Fashion
Italy’s Salvatore Ferragamo’s 2025 sales decline despite DTC growth
The group saw sequential improvement in direct-to-consumer (DTC) performance despite ongoing pressure on the wholesale channel and a challenging macroeconomic backdrop. DTC channel recorded a 0.4 per cent increase in net sales at constant exchange rates, supported by positive performances in the US, Europe, and Central and South America. However, this was offset by weaker results in Asian markets. At current exchange rates, DTC revenues declined 3.1 per cent.
Salvatore Ferragamo has reported consolidated revenues of €977 million (~$1.17 billion) in 2025, down YoY.
DTC sales rose modestly at constant exchange rates, supported by the US, Europe, and the Americas, while Asia lagged.
Q4 saw sequential DTC improvement across regions despite continued wholesale pressure amid a challenging macroeconomic environment.
The wholesale channel remained under pressure throughout the year, with net sales falling 17.1 per cent at constant exchange rates and 17.5 per cent at current exchange rates, consistent with the group’s strategy to streamline distribution and prioritise brand-aligned accounts, Salvatore Ferragamo said in a press release.

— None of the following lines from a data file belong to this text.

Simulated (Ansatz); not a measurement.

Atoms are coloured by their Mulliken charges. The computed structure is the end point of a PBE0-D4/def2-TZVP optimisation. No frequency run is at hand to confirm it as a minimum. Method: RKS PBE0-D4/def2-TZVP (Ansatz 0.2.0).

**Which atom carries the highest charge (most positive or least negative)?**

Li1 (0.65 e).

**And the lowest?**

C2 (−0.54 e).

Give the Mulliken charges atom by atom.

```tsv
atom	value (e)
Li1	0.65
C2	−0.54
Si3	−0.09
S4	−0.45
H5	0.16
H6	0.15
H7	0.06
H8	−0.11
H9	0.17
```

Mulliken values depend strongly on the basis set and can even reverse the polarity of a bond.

Region-wise, full-year net sales declined 6.5 per cent at constant exchange rates in Europe, Middle East and Africa (EMEA), while North America recorded growth of 3.1 per cent at constant exchange rates. Central and South America posted a 7.9 per cent increase at constant exchange rates, driven by double-digit DTC growth, partly offset by weaker wholesale performance. Asia Pacific net sales fell 11.5 per cent at constant exchange rates, largely due to wholesale weakness, while Japan recorded a 3.0 per cent decline at constant exchange rates.
By product category, footwear net sales declined 8.1 per cent at constant exchange rates in FY 2025, while leather goods were broadly stable with a 0.6 per cent decline. Apparel recorded marginal growth of 0.2 per cent, while silk and other products grew 3.2 per cent at constant exchange rates.
In the fourth quarter (Q4) of 2025, the group reported preliminary consolidated revenues of €282 million (~$338.4 million), down 2 per cent at constant exchange rates and 3.2 per cent at current exchange rates compared to Q4 2024.
The DTC channel delivered a strong performance during the quarter, with net sales rising 6.3 per cent at constant exchange rates and 0.6 per cent at current exchange rates. Growth accelerated sequentially compared to Q3 2025, despite a tougher comparison base, with all regions posting positive trends. Performance was supported by higher conversion rates, increased average ticket size, improved cross-selling and continued solid growth in online sales, driven by higher traffic, order volumes and order values on its official site.
In contrast, the wholesale channel recorded a sharp decline in Q4, with net sales down 30.6 per cent at constant exchange rates and 23.5 per cent at current exchange rates YoY, reflecting the group’s continued focus on controlled distribution and key accounts aligned with its brand positioning.
Regionally, EMEA total net sales declined 10.9 per cent at constant exchange rates, despite mid-single-digit growth in the DTC channel. North America posted a 2 per cent increase in total net sales at constant exchange rates, supported by high-single-digit DTC growth. Central and South America recorded a 5.1 per cent rise at constant exchange rates, while Asia Pacific saw total net sales decline 2.3 per cent at constant exchange rates despite positive DTC performance in Korea, China and Southeast Asia. Japan registered a 2.8 per cent increase in total net sales at constant exchange rates during the quarter.
Since Q2 2025, the group has implemented a revised action plan focused on strengthening alignment across design, product development, communication and distribution. Key initiatives included reinforcing core footwear icons such as the Vara and Tramezza lines, enhancing leather goods offerings with the Hug line and new best-sellers, and updating brand communication to emphasise craftsmanship and heritage through digital-first and omnichannel campaigns, added the release.
Looking ahead, Salvatore Ferragamo said that while geopolitical and macroeconomic uncertainty persists and wholesale conditions are expected to remain challenging, its focus in 2026 will be on sustaining DTC momentum, fully deploying its revised positioning and reassessing its retail distribution network to support brand desirability, topline growth and profitability.